Editor’s note: Ron Morrison, C&MA Board chairman (2005–2009), remains hopeful that Black History Month will look different in the future as The Alliance continues to create and encourage opportunities for young African Americans to lead at higher levels within the C&MA. In this series of articles, four emerging African-American leaders—Jelani Pinnock, Calvin Dorsey, Reggie Screen, and Leonard Tanks—articulate the vital influence mentors and role models have had in molding them into the leaders they are today.
***
by Jelani Pinnock (above, far right), worship pastor at Grace Church in Middleburg Heights, Ohio
Some people have passed through my life quickly like a breeze. Their time with me was short, yet still, their impact created a path for me as if clearing leaves from a sidewalk.
Then, there are others who encouraged me to lift my head and gave me great opportunity. They were like open doors.
For me, these influential people have been:
- Rev. Dr. Orlando Rivera, former chair of the Pastoral Ministry department at Nyack College who recently passed away in a tragic accident;
- Rev. Yeathus Johnson, Urban Consultant and Strategist for the Metro District of the C&MA; and
- Rev. Kelvin Walker, district superintendent of the Metro District of the C&MA.

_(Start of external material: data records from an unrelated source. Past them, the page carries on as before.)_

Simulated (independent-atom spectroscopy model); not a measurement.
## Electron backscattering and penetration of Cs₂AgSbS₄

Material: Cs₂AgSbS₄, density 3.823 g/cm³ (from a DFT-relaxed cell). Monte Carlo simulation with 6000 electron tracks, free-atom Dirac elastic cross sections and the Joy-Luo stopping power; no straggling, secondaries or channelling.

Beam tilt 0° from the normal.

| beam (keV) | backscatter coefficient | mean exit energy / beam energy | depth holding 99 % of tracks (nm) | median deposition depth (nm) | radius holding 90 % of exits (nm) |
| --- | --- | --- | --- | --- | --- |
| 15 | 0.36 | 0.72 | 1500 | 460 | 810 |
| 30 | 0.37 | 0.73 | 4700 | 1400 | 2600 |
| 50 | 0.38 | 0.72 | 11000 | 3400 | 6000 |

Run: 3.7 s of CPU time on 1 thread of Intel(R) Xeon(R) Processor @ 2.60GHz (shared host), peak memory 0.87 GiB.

Orlando and Yeathus were my eastern and western breezes, and Kelvin was my door.
The Lord’s Will
In my life as an ambitious, hungry, and often overlooked person of color, representatives who share my story, my voice, and resemble me have been catalytic. They have been inspiring and hypnotizing. Yet the right person in power with just the right amount of influence and the utmost desire to “level the playing fields of corporate career positioning” is not weightier than God’s plans. No industry connection vis-à-vis a corporate network is sovereign enough to usurp the Lord’s power to accomplish His will through the lives of His servants.
The faithfulness and obedience of Orlando, Yeathus, and Kelvin kept them in place when the odds were against them. The Lord then endowed them with influence and vision to see those who needed a breeze and an open door.
Putting People in Place
At the close of my undergrad career at Nyack College, I scrambled for recommendation letters and sat in our campus chapel service stressed about my future. I wondered, Can a person like me fit in? Should I seek to “fit in” at all? My heart cried out, “God, what are You up to?”
With no opportunities materializing at the time, I began to seek help from faculty. Dr. Amy Davis-Abdallah responded to my request, saying, “Jelani, you don’t need a recommendation letter. God has already put people in place.”
In the moment, those words brought only more fear to the surface of my already boiling heart. I rejected them mentally, but like Jacob, I kept her words in my heart.
That day, I read a passage that convicted me. God’s Word reminded me of His sovereignty and faithfulness.
Are we beginning to commend ourselves again? Or do we need, like some people, letters of recommendation to you or from you? You yourselves are our letter, written on our hearts, known and read by everybody. You show that you are a letter from Christ, the result of our ministry, written not with ink but with the Spirit of the living God, not on tablets of stone but on tablets of human hearts (2 Corinthians 3:1–3).
Endless Favor
In many ways, I was an apprentice to Yeathus who once said to me, “Jelani, we have a vested interest in you.” He proved it by offering his time. From church leadership seminars to phone calls before nerve-racking interviews with church boards, Yeathus and Orlando blew through my life clearing a path for me to walk on.
I was the sum of Orlando’s scholarship and a distant understudy to Kelvin’s pastoral ministry at Nyack College. Although we did not have a personal relationship during Kelvin’s time on campus, he knew enough of me. Led by the Holy Spirit, Kelvin’s wife, Doni, mentioned me to him. Kelvin then talked about me to my current pastor and supervisor, Sam Beatty.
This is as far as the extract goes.